Welsh Government considering minimum alcohol price, despite UK
The Welsh Government is “actively considering” bringing forward legislation on minimum alcohol pricing, despite the UK Government’s attempt to remove alcohol powers from the Assembly.
Before last year’s election, the Welsh Government published the draft Public Health (Minimum Price for Alcohol) (Wales) Bill, saying it would be a matter for the next Assembly to consider.
Under the revised Wales Bill, however, which Assembly Members last week voted to back, the sale and supply of alcohol will be decided – reserved – by Westminster.
At Senedd Question Time on Wednesday (25 January), Assembly Member Joyce Watson questioned the public health minister about the government’s alcohol policy. The Labour Mid and West Wales AM asked:
“The last Welsh Government was hoping to introduce minimum unit pricing for alcohol as a way of helping to reduce alcohol consumption in Wales, but I understand that we will not, under the new reserved powers model, be able to legislate. So my question is, first of all, do we have the power to legislate? And if we don’t have the power to legislate, what other ways are we planning to help reduce alcohol dependency and abuse?”
Minister for Social Services and Public Health, Rebecca Evans AM, replied:
“We do currently, under our existing settlement, have the power to legislate, but, unfortunately, despite numerous arguments made to the UK Government, this is one of the powers that they have sought to remove from the Assembly for the future—but we do still very much support the introduction of minimum unit pricing as an additional lever in order to reduce alcohol-related harm, and we’re actively considering the need to bring forward legislation on this matter.

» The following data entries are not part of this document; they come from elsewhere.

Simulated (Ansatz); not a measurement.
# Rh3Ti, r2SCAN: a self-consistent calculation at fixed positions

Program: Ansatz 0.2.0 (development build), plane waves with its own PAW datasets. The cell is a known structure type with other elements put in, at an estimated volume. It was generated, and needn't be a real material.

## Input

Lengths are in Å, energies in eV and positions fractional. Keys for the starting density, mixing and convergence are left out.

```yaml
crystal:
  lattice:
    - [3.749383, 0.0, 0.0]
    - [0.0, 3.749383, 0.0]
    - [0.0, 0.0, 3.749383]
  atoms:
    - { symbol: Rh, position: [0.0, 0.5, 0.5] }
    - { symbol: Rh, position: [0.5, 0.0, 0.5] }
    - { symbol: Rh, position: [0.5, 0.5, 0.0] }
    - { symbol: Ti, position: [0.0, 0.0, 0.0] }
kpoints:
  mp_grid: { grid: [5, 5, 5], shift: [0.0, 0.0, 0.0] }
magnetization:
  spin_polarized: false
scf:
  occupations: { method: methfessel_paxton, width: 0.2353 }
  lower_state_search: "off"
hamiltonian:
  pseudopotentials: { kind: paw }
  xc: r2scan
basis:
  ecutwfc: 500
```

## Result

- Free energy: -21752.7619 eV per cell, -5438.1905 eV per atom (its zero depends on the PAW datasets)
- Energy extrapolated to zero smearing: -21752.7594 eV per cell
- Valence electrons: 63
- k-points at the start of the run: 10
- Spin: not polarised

“We’re investing almost £50 million a year in our substance misuse agenda, which includes taking a range of actions to help reduce alcohol misuse in Wales. Details are set out in our latest substance misuse delivery plan for 2016 to 2018.”
Mrs Evans continued:
“It is part of a wider suite of measures that we are taking. For example, our area planning boards are doing some great work locally, and, in Newtown, in your area of Mid and West Wales, tackling under-age drinking is really important—and we’ve invested there by supporting the development of a community alcohol partnership, which is bringing together local stakeholders, trading standards, police, schools and alcohol retailers, in order to support young people in particular to avoid having a harmful relationship with alcohol.”
Speaking after the exchange, Mrs Watson added:
“Many people have stayed dry this month, whatever the weather, by giving up alcohol. It will have been easier for some than others, not least because alcohol is ubiquitous in our society.
“The fact is, the NHS – Public Health Wales – estimates around 75 per cent of adults drink too much. So I am encouraged that the Welsh Government is determined to do something about it.”
Alcohol Concern launched its Dry January campaign in 2013. Last year, according to the charity, around one in six – 16 per cent – of adults attempted to abstain from alcohol for the month.